Monday, November 19, 2012

Lincoln and the 2012 Campaign: Not a Fit, Part 22

As a people we listen to news outlets not for information but for ammunition.
We have degenerated to a state of endemic name-calling, of assuming the world will end If The Other Crowd Gets Eelected. Nothing, it seems, can shake our faith in bumper-sticker political discourse. We face real problems that are shunted off into a siding, presumably because it’s more important to blame instead of solve. We’d see this vast communal behavioral pattern as silly [which it is] if it weren’t so tragic. In short, none of us seems to put any real value on reconciliation.

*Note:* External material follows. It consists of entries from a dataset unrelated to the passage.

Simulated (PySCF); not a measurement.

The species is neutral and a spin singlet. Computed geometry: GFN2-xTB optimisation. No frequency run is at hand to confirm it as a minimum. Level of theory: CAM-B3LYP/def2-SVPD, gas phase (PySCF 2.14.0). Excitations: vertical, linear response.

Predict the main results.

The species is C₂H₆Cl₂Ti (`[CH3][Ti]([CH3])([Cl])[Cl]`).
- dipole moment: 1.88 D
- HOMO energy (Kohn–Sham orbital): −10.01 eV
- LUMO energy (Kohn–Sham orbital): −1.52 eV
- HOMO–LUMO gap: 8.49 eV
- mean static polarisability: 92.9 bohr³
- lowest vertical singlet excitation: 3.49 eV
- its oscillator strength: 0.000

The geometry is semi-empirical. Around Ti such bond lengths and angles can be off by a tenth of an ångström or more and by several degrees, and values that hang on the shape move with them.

On the other hand, nobody was as passionate about reconciliation as Lincoln, and in the world he lived in passionate hatred spilled over into a war producing more casualties than all the other conflicts this country has been involved in, from the Revolution to Iraq and Afghanistan.

We may not value reconciliation, but Lincoln did.

At one point he was visiting the sick and wounded, and came on a tent filled with Confederate wounded – the enemy. Shot-torn in both hips lay Henry L. Benbow, a colonel om the 23rd South Carolina artillary, and according to Colonel Benbow, “the President halted beside my bed and held out his hand. I was lying on my back, my hands folded across my breast.

“Looking him in the face I said, ‘Mr. President, do you know who it is to whom you offer your hand?’

“‘I do not,’ he replied.

“I said, ‘You offer it to a Confederate colonel who has fought you as hard as he could for four years!’

“‘Well,’ said he, ‘I hope a Confederate colonel will not refuse me his hand.’

“‘No sir,’ I replied, ‘I will not,’ and I clasped his hand in both of mine.”